Nobody could blame you if you weren’t aware of Anonymous’ War on Scientology. While interesting, it’s a little obscure, which sadly somewhat interferes with their mission.
The short version: The Church of Scientology has a long history of wielding lawsuits against former members and critical outsiders, usually copyright and trade secret claims. Whether it’s reasonable for a religion to have trade secrets is a subject of a lot of discussion. Places like XENU.net, the home of Operation Clambake, have a lot of backstory on the CoS’s beliefs and behaviors and goes a long way towards explaining why some people have a problem with the CoS.
When the CoS exerted a lot of effort recently to suppress a video of famous Scientologist Tom Cruise being, well… odd, even for Tom Cruise, it apparently kicked off an internet phenomenon. Anonymous declared war on the CoS, which up until Saturday was primarily online shenanigans of the hacker variety. There’s a collection of information trying to make sense of it over here.
Saturday was the first live event revolving around this phenomenon, with hundreds of people showing up at Scientology centers all over the world. There’s a collection of videos and citations of them over here, which included the following one at the CoS center off Dupont Circle. Don’t bother looking for coverage of it in WaPo.
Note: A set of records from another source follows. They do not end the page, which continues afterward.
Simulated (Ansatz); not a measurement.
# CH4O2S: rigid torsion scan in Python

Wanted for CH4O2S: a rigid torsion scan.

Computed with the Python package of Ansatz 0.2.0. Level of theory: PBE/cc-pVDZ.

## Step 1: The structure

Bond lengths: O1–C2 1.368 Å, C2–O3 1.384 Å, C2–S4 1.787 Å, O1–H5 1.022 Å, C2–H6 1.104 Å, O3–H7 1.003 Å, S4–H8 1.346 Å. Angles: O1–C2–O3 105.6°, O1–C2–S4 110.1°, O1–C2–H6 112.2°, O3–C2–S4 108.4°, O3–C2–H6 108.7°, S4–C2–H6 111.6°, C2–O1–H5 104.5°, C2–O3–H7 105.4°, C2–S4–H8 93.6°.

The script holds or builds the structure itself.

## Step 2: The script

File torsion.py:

If you’re wondering “why would anyone play that horrific song,” well, it’s because apparently the kind of people interested in Anonymous’ war on Scientology also think the Rickroll meme is funny. Which it kinda is, in the same way as the old joke “how do you keep a moron in suspense?” is funny. However since the whole point is to get someone to subject themselves to it by telling them it’s something else, it doesn’t make a lot of sense in this context. Here it just makes passers-by wonder “if their taste in music is that bad then maybe Scientology is okay.”
On the other hand, I think more protests should involve dancing, even if it’s to crap 80s songs.